Question about ESS/LSP mode

heathersuzanne · Feb 25, 2014

Hello,

We have a main hub site (CM5.2), backed up by an ESS in another country. Our remote locations are also outfitted with LSP capability, and hang off the hub site. The failover setup is that all phones register to the main procr, then failover to ESS mode in the event of an issue at the hub, and then if the phones can't get to the ESS either, they fail over to the local LSPs to do their thing.

We have about 4500 phones in about 6 countries.

Let's say hypothetically, the phones fail over to ESS or LSP mode because of some networlk issue at the main site. After the network becomes stable, we initiate a process to being the phones back to the main hub. How long (in minutes) would you expect it to take for the phones to all go back to the hub?

Currently, our phones are taking about 10-15 minutes to go back, and I feel that this is longer than I would have thought. Please let me knwo your experiences...thanks!
Heather

smokinjoe2938 · Feb 25, 2014

what are you recovery rules set at?

acss sme acis sme acss cm 5.2.1 acss cm and cmm acss aura messaging.

Mitch672 · Feb 25, 2014

Normally, the LSP's and the ESS are registered to the MAIN site. 10-15 minutes is probably about right.

You can control the remote sites, by how the "gatekeeper" list is setup in each remote media gateway.
you need to check the MGC list ("show mgc list"), in each media gateway.. would normally be main site PE (Processor Ethernet), or CLANs (CLANs are better if your ESS takes over your main sites G650s, if you have G650's at the main site), then you would list the ESS (again, if you are using CLANs, not needed), then lastly would be the local LSPs IP.
really what triggers the failover/failback is the remote gateway registration.

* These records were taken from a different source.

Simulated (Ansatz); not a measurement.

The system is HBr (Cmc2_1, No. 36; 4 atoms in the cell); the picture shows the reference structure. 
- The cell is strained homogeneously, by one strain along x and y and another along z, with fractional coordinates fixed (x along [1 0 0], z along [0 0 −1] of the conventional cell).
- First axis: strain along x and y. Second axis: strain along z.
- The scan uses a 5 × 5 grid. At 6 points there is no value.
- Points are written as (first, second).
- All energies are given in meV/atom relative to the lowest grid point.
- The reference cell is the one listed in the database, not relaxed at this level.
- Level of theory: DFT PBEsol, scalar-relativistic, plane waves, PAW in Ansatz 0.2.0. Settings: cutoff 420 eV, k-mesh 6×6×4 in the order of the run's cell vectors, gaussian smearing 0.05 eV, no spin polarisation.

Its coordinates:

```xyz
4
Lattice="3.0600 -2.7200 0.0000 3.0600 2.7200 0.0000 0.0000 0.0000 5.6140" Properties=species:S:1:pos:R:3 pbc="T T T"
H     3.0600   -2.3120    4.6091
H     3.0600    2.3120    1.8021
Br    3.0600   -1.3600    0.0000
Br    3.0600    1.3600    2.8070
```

You can also control the failback of the ESS as well, sometimes they are manual ("get forced takeover port-network x"), depends on how you have it setup.

Mitch

AVAYA Certified Expert

heathersuzanne · Feb 25, 2014

Hi Guys,

Thank you for the feedback! The timer is set to wait an hour before it will try to fail back - and that works perfectly. But once the process starts, I guess I just thought the phones would move back to the main hub site faster. After the hour is up and the network has been stable for an hour, the phones that had re-registered to the ESS or the LSPs start looking for their original 'home base' and it takes longer than expected. But from what you mention, this is normal....

Guess I cant have it all

Heather

smokinjoe2938 · Feb 25, 2014

As Mitch672 stated, if you are sure the wan link is stable then just do a get forced taker over command.

acss sme acis sme acss cm 5.2.1 acss cm and cmm acss aura messaging.

heathersuzanne · Feb 25, 2014

The get forced takeover command works as well, and I dont have a problem with that...but once I type the command it takes 10-15 minutes for the phones to completely be registerd back to the main site. Than's what I was questioning. Thanks for all the feedback!

4merAvaya · Feb 25, 2014

A word of caution (from experience): If your phones are registered to the primary server pair and you have a network issue, and the remote goes into stand-alone mode, the phone may stay registered but all of you remote trunks are in-service/idle at the remote site with no stations connected to the remote gateway.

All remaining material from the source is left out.